The finding that the Sun is relatively richer than Earth in oxygen-16, the most common oxygen isotope, contradicts the conventional wisdom that Earth has the same oxygen isotope composition as the Sun.

The discovery also gives researchers a reference point for the oxygen composition at the origin of the Solar System.

Oxygen-16, with eight protons and eight neutrons, comprises 99.8% of the oxygen on Earth. There are smaller amounts of oxygen 17 and oxygen 18, whose proportions vary throughout the Solar System.

Scientists have measured slightly different proportions on Earth, Mars, the Moon and in meteorites, as if each place has its own oxygen fingerprint.

"We had a map for oxygen isotopes," said Kevin McKeegan, a cosmochemist at the University of California, Los Angeles. "But we didn't know which way was up," he added.

For the analysis, McKeegan and his group used a mass spectrometer on a 3-millimetre-square section of a silicon wafer containing oxygen from the solar wind.

Using a beam of caesium ions, the researchers eroded the top 20 nanometres of the sample to remove any contamination by Earth-based oxygen. Then, in a vacuum, they measured the isotopic composition of the Sun's oxygen, using the ion beam to knock the atoms loose from the silicon trap, and found a greater proportion of oxygen-16 than on Earth.

According to Marc Chaussidon, one of the researchers, scientists now need to understand why Earth's oxygen composition is different from the Sun's, and what chemical processes caused the change.

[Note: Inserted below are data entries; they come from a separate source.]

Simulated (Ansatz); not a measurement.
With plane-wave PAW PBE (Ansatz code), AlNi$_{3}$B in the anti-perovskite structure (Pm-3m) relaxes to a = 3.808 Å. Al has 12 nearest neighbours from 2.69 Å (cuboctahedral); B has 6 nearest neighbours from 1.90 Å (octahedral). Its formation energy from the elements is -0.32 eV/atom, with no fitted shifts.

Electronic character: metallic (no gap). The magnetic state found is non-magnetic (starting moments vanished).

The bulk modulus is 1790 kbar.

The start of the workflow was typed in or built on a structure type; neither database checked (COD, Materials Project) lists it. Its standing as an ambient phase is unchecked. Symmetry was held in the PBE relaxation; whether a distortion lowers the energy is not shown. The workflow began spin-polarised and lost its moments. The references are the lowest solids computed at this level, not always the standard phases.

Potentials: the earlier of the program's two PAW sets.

Whatever the process, it would have sucked out oxygen-16 while the gas of the proto-Solar System condensed into solid grains that coalesced into the planets.

"It would also have been one of the very first things to happen in the 4.5685-billion-year-old Solar System," said Chaussidon. "The mystery process would have stripped away the oxygen-16 within the system's first few million years of existence," he added.